Canadian Biomass Magazine

Manitoba sawmill using ORC to get power from biomass

June 26, 2012
By Scott Jamieson

ge_organic_rankin_cycle_engineJune 26, 2012, Swan River, MB - Spruce Products Limited has been successfully running a small-scale power generating system at its Manitoba sawmill for over six months, using mill residues and an Organic Rankin Cycle (ORC) system to cut its energy purchases.

"We’ve wanted to use waste wood to generate electricity for a while,
because it’s good for the environment and for business,” says Ward
Perchuk, President of Spruce Products Limited (SPL), in an NRCan report. Perchuk’s company is involved in a pilot project that uses the ORC to generate electricity from the low-pressure steam coming from the mill’s waste-wood-fired boilers.

SPL manufactures premium
lumber and softwood products for the construction and integrated wood
products industries. The company, in Swan River, Manitoba, employs about
80 people and produces 40 million board feet of lumber per year. It
also generates about 50 000 tonnes of wood waste per year. The company
requires steam, mostly for drying lumber and heating the mill. Excess
wood waste is typically incinerated.

The ORC project, funded by Manitoba Hydro’s Power Smart Bioenergy Optimization program with financial support from NRCan’s Clean Energy Fund,
is the second in a series of pilot projects that aim to highlight the
potential of bioenergy technologies for reducing energy costs and waste –
the first was a pyrolysis oil project with Tolko Industries Ltd.
at The Pas, Manitoba. The bioenergy program provides financial
incentives that offset project evaluation and capital investment costs.

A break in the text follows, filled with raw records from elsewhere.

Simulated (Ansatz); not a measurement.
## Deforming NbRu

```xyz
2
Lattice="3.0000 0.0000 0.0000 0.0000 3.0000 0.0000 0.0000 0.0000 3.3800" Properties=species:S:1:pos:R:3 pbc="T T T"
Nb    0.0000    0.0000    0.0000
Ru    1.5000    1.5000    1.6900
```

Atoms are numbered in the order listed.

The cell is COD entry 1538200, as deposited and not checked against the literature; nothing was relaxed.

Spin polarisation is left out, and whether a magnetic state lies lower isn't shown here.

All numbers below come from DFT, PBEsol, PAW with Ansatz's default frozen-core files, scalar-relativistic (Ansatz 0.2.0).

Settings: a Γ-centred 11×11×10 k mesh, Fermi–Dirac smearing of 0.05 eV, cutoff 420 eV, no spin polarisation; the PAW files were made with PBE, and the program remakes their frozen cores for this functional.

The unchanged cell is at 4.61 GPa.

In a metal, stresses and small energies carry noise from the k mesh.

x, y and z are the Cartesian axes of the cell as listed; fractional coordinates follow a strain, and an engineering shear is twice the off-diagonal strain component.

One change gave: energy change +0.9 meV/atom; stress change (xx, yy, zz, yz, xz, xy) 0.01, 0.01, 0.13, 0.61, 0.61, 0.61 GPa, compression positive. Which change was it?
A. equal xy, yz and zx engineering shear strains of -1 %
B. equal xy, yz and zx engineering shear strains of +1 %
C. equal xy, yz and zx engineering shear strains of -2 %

“The SPL project is the first ORC installation of its kind in Canada,” notes Jeremy Langner, Renewable Energy Engineer at Manitoba Hydro, adding that SPL
was an ideal candidate because the company is a leader in energy
efficiency and productivity. “The company has already installed advanced
technologies and always looks for ways to maximize efficiency and
minimize waste.”

The ORC unit, housed in a building adjacent to the mill’s boiler house, generates approximately 100 kW net of electricity. Langner says that the GE Clean CycleTM 125 unit has been operating for a few months, and SPL is now optimizing operational details, including “getting winter-proofed.”

Deny St. George, Senior Biosystems Engineer at Manitoba Hydro, adds that ORC
units are available in a variety of sizes and can capture heat from a
variety of waste heat sources including exhaust gas streams. He sees
applications in the steel, chemical and cement industries. The next
bioenergy demonstration projects will showcase the use of syngas from
gasification of waste wood, biogas from anaerobic digestion of livestock
manure and biocarbon from the carbonization of waste wood, which St.
George plans to have underway by the summer of 2012. St. George says
that ORC technology offers
significant electrical savings by utilizing waste heat; thereby
increasing the company’s bottom line and environmental performance.
“Manitoba Hydro’s bioenergy program has provided us the opportunity to
explore an innovative energy-saving technology,” says Perchuk.